The Turkish Statistical Agency recently published a revised set of Gross Domestic Product (GDP) series, with some rather striking consequences for Turkey’s economy.
One less covered aspect of the new publication is the accompanying data on province-level GDP for the period 2004-2014. This is a welcome addition to students of Turkey, and I couldn’t help taking a look at it.
There are several interesting aspects of the Turkish economy that manifest itself in the data, such as the provinces of Istanbul and Kocaeli (the commercial and manufacturing centers of Turkey respectively) having US dollar GDP per capita levels in 2014 roughly similar to that of Saudi Arabia. Turkey’s economic output is also very heavily concentrated in the four largest provinces, Istanbul, Ankara, Izmir, and Bursa, which together account for almost exactly half of Turkey’s 2014 GDP, as can be seen below.

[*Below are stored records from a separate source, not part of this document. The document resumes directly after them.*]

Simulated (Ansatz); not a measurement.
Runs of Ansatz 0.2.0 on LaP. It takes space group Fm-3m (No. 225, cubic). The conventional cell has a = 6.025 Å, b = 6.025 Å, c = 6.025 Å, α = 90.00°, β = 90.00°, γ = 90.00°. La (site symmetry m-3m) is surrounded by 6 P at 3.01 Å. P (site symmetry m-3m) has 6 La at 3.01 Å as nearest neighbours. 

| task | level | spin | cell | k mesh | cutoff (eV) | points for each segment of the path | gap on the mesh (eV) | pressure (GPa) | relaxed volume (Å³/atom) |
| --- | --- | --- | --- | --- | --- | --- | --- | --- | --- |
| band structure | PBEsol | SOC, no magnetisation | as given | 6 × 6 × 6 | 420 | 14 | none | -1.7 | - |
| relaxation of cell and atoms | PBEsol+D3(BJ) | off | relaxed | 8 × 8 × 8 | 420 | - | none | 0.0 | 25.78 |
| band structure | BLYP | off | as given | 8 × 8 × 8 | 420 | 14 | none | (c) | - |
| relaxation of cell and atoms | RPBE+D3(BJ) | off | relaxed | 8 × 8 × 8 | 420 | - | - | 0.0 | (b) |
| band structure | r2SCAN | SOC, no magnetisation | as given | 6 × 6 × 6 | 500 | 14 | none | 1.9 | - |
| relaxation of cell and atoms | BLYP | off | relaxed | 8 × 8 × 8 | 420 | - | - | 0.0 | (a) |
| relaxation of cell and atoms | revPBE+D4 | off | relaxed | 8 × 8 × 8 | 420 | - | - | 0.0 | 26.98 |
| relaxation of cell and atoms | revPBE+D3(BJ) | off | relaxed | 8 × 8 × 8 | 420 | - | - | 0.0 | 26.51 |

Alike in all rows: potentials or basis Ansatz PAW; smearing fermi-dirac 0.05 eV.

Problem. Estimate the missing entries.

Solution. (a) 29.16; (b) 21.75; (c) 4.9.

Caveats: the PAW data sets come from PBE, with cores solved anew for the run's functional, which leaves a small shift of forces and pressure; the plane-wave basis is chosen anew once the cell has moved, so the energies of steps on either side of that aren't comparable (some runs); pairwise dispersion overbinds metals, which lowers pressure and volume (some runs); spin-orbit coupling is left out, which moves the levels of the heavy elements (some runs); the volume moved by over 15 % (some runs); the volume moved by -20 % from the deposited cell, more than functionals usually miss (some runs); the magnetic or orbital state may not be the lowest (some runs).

As for the evolution of GDP per capita over time, the below graph plots the province-level values (deflated by the World Bank’s GDP deflator) indexed to their corresponding 2004 values. Interestingly, Kocaeli, has preformed rather well, whereas Ankara has growth the second-slowest of all provinces.
This graph shows amongst others the severity of the 2008/2009 crisis overall, as well as the sharp fall and subsequent sharp increase in GDP per capita in Kocaeli. In order to illustrate more clearly how individual provinces fared during the entire period, the below graph shows the growth rate in GDP per capita over the whole period 2004-2014, as well as two periods 2004-2009 and 2009-2014, by province. The left hand graph shows unadjusted growth rates, whereas the right-hand side graph adjusts the growth rates for the 2004 level of GDP ( in order to partial out convergence-driven growth).
As seen in the left-hand graph the period 2004-2009 exhibited lower growth rates than the subsequent 2009-2014 period (illustrated by the red dots lying more to the right of the red ones overall). Among the highest growing provinces are several small southeastern provinces, such as Siirt, Mardin, and Bingol. It is not surprising to see smaller provinces growing faster, as this is likely driven by forces of convergence, but even when one adjusts for the initial level of GDP per capita, this provinces still performed rather well.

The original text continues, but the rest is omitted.